Especially now with the U.S. election results, many pundits appear rather taken aback by the increasing evidence of George W. Bush’s “faith-based” presidency—his “true-believer” confidence that if you just “believe,” all things are possible. Those who have this faith believe they can transcend the reality that circumscribes the actions of those who lack such belief.

In his October 17th New York Times article, “Without a Doubt,” Ron Suskind recounts a conversation with a senior Bush adviser in the summer of 2002, who noted that people such as Suskind were “in what we call the reality-based community.” When Suskind attempted a reply, the adviser replied: “That’s not the way the world really works anymore. . . . We’re an empire now, and when we act, we create our own reality. And while you’re studying that reality—judiciously, as you will—we’ll act again, creating other new realities, which you can study too, and that’s how things will sort out. We’re history’s actors . . . and you, all of you, will be left to just study what we do.”

This “arrogance of power” is right out of the imperial doctrine of Theodore Roosevelt, which was once called “pure act,” or in a larger sense, the “action principle” of fascism. Clearly, any empire’s administration believes that it is not constrained by the reality of the same “Law” that applies to the rest of society.
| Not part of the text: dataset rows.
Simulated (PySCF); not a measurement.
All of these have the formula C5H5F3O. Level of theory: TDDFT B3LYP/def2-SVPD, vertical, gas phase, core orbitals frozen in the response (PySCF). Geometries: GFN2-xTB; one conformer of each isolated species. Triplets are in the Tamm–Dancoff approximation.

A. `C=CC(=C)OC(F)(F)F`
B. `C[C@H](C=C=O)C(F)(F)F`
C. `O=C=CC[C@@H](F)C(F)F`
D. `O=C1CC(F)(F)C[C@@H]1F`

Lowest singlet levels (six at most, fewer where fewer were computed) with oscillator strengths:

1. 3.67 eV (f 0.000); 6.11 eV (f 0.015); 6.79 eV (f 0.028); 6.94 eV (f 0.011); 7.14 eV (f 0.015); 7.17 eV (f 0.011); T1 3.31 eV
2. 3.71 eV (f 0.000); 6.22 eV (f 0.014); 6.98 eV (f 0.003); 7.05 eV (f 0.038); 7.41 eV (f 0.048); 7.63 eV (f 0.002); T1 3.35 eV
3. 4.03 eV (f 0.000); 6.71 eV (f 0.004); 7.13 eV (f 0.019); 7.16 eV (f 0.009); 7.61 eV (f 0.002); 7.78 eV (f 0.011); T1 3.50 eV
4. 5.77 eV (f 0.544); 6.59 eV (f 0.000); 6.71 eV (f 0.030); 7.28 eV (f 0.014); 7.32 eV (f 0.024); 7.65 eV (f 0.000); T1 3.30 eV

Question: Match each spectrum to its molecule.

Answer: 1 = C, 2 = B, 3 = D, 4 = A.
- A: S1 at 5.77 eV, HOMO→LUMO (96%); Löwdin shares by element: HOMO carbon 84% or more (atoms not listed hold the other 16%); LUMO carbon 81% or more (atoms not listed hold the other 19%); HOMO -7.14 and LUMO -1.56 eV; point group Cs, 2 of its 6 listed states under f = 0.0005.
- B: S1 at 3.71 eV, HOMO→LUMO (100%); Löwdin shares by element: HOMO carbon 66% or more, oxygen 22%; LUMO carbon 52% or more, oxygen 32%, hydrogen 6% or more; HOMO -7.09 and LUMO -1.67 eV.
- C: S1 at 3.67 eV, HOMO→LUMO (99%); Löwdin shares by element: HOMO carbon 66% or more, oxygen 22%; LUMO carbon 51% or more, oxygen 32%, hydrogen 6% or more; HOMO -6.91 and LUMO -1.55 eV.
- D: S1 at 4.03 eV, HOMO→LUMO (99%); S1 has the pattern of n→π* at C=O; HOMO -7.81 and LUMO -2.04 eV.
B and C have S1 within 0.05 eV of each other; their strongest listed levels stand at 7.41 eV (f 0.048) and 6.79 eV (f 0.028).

But, what is perhaps most significant in the events recounted by Suskind and in the election results is not President Bush’s confident, unquestioning faith that he is “God’s instrument,” but the blind faith of his fundamentalist followers, reminiscent of Sinclair Lewis’s descriptions in Elmer Gantry. As Suskind somewhat differently observes, one might say that George W. Bush went up the hill as a tolerant Methodist, and came down as a puritanical Calvinist.

What is less understood is that all of the great empires in history have been characterized by a decline of reason and an increase in super-naturalist faith, combined with a belief in the empire with the emperor holding God’s “mandate” on earth.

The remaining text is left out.